The FCA has fined Cypriot contract for differences (CFD) firm Forex TB Limited (FXTB) £276,100.
In 2021, FXTB breached:
- Principle 6 of the FCA’s Principles for Businesses by failing to pay due regard to the interests of its customers and treat them fairly; and
- section 20(1) of the Financial Services and Markets Act 2000 by carrying out the regulated activity of advising on investments without the requisite permissions.
The FCA points out that CFDs are complex leveraged financial products used to speculate on the movement in prices on a wide range of assets. This means that they carry a considerable risk of substantial losses.
According to the FCA, FXTB pressured customers to put their money at risk through CFD trading. In some cases, it encouraged them to borrow money from friends or family. It frequently provided its customers with investment advice, despite not being authorised to do so. FXTB’s customers were inexperienced in trading and did not always understand the risks associated with CFDs, which FXTB did not fully explain to them. FXTB also enabled customers to become 'professional clients' by encouraging them to provide false information. This meant these consumers lost the protections that they should have had as “retail clients”.
This all led to customers losing significant sums of money. Consumers in the UK lost £4,426,023.

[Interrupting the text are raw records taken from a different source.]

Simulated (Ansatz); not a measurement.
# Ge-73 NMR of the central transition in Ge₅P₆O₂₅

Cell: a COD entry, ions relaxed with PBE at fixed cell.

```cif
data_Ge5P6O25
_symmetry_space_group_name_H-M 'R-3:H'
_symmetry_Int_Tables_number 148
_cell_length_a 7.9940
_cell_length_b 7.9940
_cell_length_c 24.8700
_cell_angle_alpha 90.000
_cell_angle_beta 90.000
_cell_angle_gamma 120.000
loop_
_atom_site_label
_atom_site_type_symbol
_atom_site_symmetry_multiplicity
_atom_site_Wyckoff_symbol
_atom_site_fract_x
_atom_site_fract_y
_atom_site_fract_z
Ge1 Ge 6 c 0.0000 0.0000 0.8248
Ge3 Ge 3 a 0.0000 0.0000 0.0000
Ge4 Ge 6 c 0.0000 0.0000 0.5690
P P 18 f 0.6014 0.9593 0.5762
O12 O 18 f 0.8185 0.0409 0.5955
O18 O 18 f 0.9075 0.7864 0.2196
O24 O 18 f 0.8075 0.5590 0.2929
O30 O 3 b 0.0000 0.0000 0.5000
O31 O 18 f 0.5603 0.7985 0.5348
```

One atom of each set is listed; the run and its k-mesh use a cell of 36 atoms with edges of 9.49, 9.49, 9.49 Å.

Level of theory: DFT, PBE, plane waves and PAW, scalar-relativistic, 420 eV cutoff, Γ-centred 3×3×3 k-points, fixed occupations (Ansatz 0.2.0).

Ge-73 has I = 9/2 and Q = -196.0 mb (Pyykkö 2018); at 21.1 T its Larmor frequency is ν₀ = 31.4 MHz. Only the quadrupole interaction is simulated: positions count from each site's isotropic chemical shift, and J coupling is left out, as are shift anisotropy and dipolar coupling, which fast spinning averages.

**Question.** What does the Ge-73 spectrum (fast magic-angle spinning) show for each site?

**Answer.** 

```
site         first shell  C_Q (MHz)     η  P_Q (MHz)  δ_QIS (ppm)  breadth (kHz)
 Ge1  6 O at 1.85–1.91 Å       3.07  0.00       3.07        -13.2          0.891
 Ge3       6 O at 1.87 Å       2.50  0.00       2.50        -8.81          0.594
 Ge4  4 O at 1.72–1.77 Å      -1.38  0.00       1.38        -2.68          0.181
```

The FCA considers FXTB’s misconduct was made worse by the fact that it exploited customers who, because of their inexperience, were vulnerable. FXTB risked, and in some cases caused, individual customers to lose substantial amounts of money.
The FCA required FXTB to stop providing services to UK consumers on 12 April 2021. No business in the UK has been conducted by FXTB since this date. From 10 October 2023, FXTB no longer held any FCA permissions.
The FCA would have imposed a fine of £1.215m. However, it reduced it as FXTB demonstrated that this would cause it serious financial hardship, perhaps ironic as they had caused customers financial hardship!
In 2020, the FCA also acted against four other Cypriot investment firms who were offering high risk CFDs to UK investors. They also stopped the UK operations of a further 16 CFD providers that had entered the UK’s temporary permissions regime in 2021.
Fines are all very well, but are there any consumer redress options? If there have been widespread regulatory failings by a business, the FCA may require it to enter a consumer redress scheme. This will include a set of rules that the business must follow when compensating its customers for a specific issue. In this case, FXTB has already paid compensation to the relevant consumers.